It was only last week at a banquet that Mrs. Wood, wife of the United States Military Attaché at the legation here, was asking Baron Komura, Minister of Foreign Affairs, if it was true that the Japanese government had made an appropriation to buy back the heirlooms which needy Japanese of good family had sold abroad.

“No,” said Komura, “we are too poor. What is gone is gone. It may be that some private parties are buying them up, but not the government. I have heard that even some of the temple relics, their most prized bronzes and lacquers, have gone. The people forsake the old gods, the priest gets poor, the curio man comes with gold and away go the musty monuments of centuries.”

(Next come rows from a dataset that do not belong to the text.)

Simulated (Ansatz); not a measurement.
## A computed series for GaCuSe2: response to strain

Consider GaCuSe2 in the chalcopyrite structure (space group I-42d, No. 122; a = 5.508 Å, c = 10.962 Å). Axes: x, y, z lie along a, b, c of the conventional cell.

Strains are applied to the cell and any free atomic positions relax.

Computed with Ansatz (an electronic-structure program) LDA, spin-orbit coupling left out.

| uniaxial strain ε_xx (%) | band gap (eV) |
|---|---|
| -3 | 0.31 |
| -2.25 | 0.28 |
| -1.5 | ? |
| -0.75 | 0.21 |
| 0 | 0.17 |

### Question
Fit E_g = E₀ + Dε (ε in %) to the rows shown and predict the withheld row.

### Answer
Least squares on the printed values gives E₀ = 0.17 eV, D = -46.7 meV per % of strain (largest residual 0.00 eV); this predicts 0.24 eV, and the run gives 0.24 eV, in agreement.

At this moment, with an almost sinister frown the Marquis Ito interrupted. “What’s that?” he called. The conversation was repeated. The inscrutable eyes closed, then he opened them with a squint and said to Mrs. Wood:

“America can have all the relics Japan has—her bronzes, gilts, ivories, lacquers, silks, her temples, everything but the land and the people—for gold. We want American gold.”

“Couldn’t America buy Japan?” asked Mrs. Wood, playfully.

The old man mused a while. Finally he said:

“I have no doubt that America has the enterprise to build a ship large enough to float our island to the Golden Gate and anchor it there, but if you do that I bid America beware that we do not annex her!”